It probably rarely affects actual usage, but I suggest this as a credible distinguishing case...
The Queen's invited me to one of her garden parties, but don't want to go because I'll have to eat those stupid cucumber sandwiches, which I know will give me indigestion.
I think the vast majority of native speakers would prefer have over need above. My guess is it's because need connotates more strongly with necessity, while have to (usually pronounced haff/hat in present/past tense) connotates more strongly with obligation (often, to external authority, as opposed to meeting "internal" needs/requirements).
I can't think of a corresponding context where need is preferred over have to, and I admit I've no authoritative source for my speculation as to why (or even whether) my cited case applies.
EDIT: There's also a difference when the perfect construction is used to reflect the fact that something was actually done, despite being unnecessary/not required, as opposed to not done, because it was unnecessary. Given OP's full context, obviously the former applies, but...
1a: * He stayed in bed because he needn't have got up so early. (syntactic nonsense)

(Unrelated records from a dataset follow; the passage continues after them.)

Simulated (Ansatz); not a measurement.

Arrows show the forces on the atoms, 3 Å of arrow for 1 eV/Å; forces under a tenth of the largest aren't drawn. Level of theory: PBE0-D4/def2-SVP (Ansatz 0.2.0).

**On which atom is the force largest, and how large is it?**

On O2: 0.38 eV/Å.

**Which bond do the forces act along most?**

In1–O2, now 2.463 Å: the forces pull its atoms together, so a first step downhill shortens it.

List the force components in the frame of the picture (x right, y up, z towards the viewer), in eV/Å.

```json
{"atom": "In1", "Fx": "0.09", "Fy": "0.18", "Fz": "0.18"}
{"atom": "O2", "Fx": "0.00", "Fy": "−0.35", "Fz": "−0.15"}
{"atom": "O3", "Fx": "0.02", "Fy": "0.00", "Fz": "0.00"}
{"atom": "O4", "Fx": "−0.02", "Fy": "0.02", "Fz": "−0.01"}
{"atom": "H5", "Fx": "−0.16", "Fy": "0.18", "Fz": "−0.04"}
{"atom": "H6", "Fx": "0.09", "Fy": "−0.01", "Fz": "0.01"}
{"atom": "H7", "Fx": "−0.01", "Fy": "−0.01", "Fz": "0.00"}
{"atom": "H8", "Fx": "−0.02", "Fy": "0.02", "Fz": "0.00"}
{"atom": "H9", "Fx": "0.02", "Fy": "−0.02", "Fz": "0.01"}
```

2a: He stayed in bed because he didn't have to get up so early.
3a: He stayed in bed because he didn't need to get up so early. ("equivalent" to 2a)
Arguably the principle of horror aequi (we don't like to hear or read identical constructions too close together) militates in favour of You didn't need to have done that (but explicitly, you did) rather than the have to version. But I'm not convinced it really matters there, because of the hafta pronunciation difference.